Friday, January 17, 2014

This Doesn't Just Apply to Earthquakes

"We created a society that requires the Internet to function," said U.S. Geological Survey seismologist Lucy Jones, who is heading L.A.'s new effort. "The Internet is adding this whole new level of ... complexity to our society."  ...

Even if the [cellular telephone] towers are not damaged, a surge in phone usage after a major quake is sure to bring interruptions.

The relatively modest magnitude 5.5 Chino Hills quake in 2008 caused major problems with cellphone and land-line communications. Some cellphone companies reported up to an 800% increase in calls, far more than they had expected in a true disaster. Even phones in some police agencies near the epicenter were knocked off line.

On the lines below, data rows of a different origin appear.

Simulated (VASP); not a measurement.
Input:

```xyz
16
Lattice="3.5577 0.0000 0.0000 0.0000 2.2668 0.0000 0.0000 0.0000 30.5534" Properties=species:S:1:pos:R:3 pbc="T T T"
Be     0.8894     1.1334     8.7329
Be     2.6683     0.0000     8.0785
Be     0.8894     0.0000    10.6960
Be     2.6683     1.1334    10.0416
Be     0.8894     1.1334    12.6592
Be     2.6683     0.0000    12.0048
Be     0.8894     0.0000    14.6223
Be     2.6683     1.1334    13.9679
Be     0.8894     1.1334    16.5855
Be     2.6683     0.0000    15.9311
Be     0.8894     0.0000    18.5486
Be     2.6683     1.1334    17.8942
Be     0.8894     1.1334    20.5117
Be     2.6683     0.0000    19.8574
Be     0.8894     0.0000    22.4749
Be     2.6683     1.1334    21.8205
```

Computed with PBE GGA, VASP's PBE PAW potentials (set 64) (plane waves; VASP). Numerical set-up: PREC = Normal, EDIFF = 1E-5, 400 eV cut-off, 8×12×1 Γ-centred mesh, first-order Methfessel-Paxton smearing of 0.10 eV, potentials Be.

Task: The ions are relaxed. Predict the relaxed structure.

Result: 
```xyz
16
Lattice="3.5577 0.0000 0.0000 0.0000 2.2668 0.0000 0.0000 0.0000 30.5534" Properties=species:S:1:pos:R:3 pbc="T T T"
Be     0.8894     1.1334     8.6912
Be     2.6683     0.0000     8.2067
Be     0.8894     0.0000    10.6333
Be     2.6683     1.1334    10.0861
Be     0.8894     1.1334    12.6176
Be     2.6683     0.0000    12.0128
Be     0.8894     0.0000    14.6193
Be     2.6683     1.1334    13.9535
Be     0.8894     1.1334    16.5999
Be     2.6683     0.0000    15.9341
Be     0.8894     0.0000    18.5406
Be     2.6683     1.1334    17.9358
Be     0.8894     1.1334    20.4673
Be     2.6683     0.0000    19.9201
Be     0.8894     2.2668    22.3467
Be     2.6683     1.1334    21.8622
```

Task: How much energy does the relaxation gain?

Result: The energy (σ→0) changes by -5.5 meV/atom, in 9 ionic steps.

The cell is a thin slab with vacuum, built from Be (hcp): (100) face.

As we have discussed on a number of occasions, the U.S. is not spending sufficient resources in dealing with genuine threats that could cripple our society. We are too busy patting down grandmothers at airports.

I assure you a super tornado or a category 4 or 5 hurricane will cause problems similar to the ones described in the Times story about earthquake risks. The U.S. has been at a record interval without a major hurricane -- the last was in 2005. I increasingly fear we are dealing with "out of sight, out of mind" along the Gulf and southern Atlantic coasts which may lead to a very nasty surprise.

1 comment:

  1. Interesting you post this on the 20th anniversary of the Northridge earthquake. Which occurred in that quaint time before widespread cell phone and internet usage.